Two reports released by the government and a state-run research think tank on Wednesday showed that the frozen property market has slowly shown signs of a revival since last year, largely thanks to government policies that boosted transactions.

According to a report by the Ministry of Land, Infrastructure and Transport, national housing transactions jumped 34.1 percent in January from a year earlier - the best performance for the month since 2006.

Housing sales stood at 79,320 units in January, the report showed.

In Seoul and the surrounding area, transactions spiked 32.5 percent to 34,301 year-on-year. The figure in the other provincial areas also surged, 35.3 percent to 45,019.

The remarkable increase in sales can largely be attributed to a series of measures announced by the government last year to help revitalize the moribund real estate market, the report said. The government slashed the minimum age for housing units eligible for reconstruction from 40 to 30 years to allow builders the ability to renovate old apartment buildings sooner.

This was considered significant for reviving the market, particularly considering common practices here, in which many investors buy old apartments close to renovation before prices increase.

The other report, released Wednesday by the state-run Korea Development Institute (KDI), stated that the country’s housing market improved in the fourth quarter of 2014, with home prices and transactions going up.

The prices of homes in the country rose 1.3 percent in the period between October and December compared to the same period in 2013, and 1.2 percent from the previous quarter.

The think tank added that the government’s decision to ease the loan-to-value ratio and debt-to-income ratio contributed to those figures, making it easier for buyers to take out loans.

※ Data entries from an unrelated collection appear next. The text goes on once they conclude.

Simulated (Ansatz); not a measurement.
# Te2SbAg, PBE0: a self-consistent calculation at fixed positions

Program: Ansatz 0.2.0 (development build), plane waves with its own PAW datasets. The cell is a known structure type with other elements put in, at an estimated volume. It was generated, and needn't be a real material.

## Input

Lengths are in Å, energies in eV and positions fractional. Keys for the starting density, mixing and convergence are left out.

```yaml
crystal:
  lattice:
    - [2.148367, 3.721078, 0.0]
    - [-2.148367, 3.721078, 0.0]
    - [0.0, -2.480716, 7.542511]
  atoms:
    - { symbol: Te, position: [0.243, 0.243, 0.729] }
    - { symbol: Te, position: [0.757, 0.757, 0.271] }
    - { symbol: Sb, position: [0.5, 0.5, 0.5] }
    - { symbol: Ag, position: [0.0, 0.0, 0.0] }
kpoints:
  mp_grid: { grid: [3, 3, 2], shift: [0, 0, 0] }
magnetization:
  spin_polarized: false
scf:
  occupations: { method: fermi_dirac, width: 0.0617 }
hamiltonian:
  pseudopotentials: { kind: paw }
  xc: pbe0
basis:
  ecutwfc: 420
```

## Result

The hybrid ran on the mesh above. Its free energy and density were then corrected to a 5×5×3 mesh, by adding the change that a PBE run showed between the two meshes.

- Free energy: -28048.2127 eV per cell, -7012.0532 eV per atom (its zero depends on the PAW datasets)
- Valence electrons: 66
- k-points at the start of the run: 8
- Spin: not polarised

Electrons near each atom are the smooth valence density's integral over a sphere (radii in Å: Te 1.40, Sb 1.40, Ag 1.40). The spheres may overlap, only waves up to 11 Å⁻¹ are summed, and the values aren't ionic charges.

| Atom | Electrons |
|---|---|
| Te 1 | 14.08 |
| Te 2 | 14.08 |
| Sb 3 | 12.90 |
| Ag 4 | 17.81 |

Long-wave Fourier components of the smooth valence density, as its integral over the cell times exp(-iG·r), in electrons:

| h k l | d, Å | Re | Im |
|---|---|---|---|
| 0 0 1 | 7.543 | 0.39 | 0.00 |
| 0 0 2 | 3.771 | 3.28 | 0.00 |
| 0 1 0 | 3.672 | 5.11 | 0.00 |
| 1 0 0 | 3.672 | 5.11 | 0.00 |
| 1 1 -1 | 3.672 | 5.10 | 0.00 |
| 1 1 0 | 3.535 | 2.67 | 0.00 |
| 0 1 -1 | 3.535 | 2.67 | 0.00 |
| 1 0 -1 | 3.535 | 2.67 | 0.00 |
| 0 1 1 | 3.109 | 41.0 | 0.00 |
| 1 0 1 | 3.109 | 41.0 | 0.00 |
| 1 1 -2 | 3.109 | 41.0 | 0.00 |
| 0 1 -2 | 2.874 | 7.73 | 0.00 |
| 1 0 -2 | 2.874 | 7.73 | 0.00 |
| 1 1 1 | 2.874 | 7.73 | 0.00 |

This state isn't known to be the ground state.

Its report also showed that transactions stood at 291,555 during that three-month period, up 8.6 percent from a year earlier. That’s 30 percent higher than the quarterly average of 224,557 since 2006.

“The market is showing signs of improvement, largely due to the government’s measures announced in September [intended] to bolster the real estate market,” the report said.

Additionally, average jeonse prices rose 3 percent from the year before. The cost of the long-term deposit on leased homes reached 70 percent of the actual cost of houses in the fourth quarter, the KDI report said.